Differentiation: The Key to Unlocking the Joy of Torah Study for All Students

Lisa Exler and Bryna Leider

In January, the third grader’s struggles with Chumash became almost unmanageable. He alternated between resting his head on his closed book, doodling in it and making jokes that disrupted his class at Beit Rabban Day School in New York City. When a teacher worked with him one-on-one and asked him to read a pasuk aloud, he responded, “I can’t. I hate Chumash.” Indeed, when he eventually opened his Chumash and started to read, he mispronounced many words. The only time he engaged productively was when he enthusiastically argued his point during discussions about ethical questions in the text.

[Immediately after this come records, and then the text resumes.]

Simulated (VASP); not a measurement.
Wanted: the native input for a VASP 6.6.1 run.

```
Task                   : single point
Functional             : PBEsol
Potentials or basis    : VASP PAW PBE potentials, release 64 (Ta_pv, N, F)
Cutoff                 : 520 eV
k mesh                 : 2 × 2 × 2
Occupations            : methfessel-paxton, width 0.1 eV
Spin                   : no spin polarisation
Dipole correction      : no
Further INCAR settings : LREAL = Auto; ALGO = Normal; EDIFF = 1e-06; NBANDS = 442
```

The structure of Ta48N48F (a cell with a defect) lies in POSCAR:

Fast forward to early June. The aforementioned third grader (we’ll call him Shai) and two of his classmates are working on an activity to reinforce possessive endings. They choose a card from a pile and complete a chart that asks them to copy the word, separate it into the noun and the possessive ending and translate the word. Shai helps his classmates when they have trouble figuring out some of the endings. When asked to reflect on second half of his year in Chumash, Shai says, “I grew a lot! I can read better now, and I can translate better. Next year I want to get better at translating. I used to not like Chumash, but now I do.”

What changed between January and June? Differentiation.

Beit Rabban’s vision in Chumash is that all students will effectively engage with the text in its original language, such that they can understand the text, construct their own interpretation of it, connect emotionally to it and develop a love of Torah study. In January, many students were not achieving this vision. So in the latter part of the year, the Chumash teachers at Beit Rabban Day School participated in The Jewish Education Project’s Tiny School initiative, in which schools test out a future educational vision on a small scale. The project was based, with permission, on 4.0 Schools’ Tiny Fellowship. Only when teachers began to differentiate instruction in Chumash classes, which they learned through the Tiny School initiative, did Beit Rabban begin to achieve its goals in Chumash.

The Program of Professional Development

Allison Cook and Orit Kent posit that changes to text-based instruction, and other educational change work, emerge from progress in three domains: stance (attitudes and beliefs), pedagogical structures and core practices (“Havruta Inspired Pedagogy: Fostering An Ecology of Learning for Closely Studying Texts with Others”). In the context of our initiative, stance was the teachers’ attitudes and beliefs about differentiation. For the professional development to succeed, teachers needed to believe that students would be more successful if Chumash was taught in a differentiated way. Teachers also had to learn the pedagogical structures—how to organize the time and space in the classroom—that allow for differentiation. Finally, teachers needed to be familiar with the core competencies and skills that Chumash learners use and the techniques that help them become increasingly adept.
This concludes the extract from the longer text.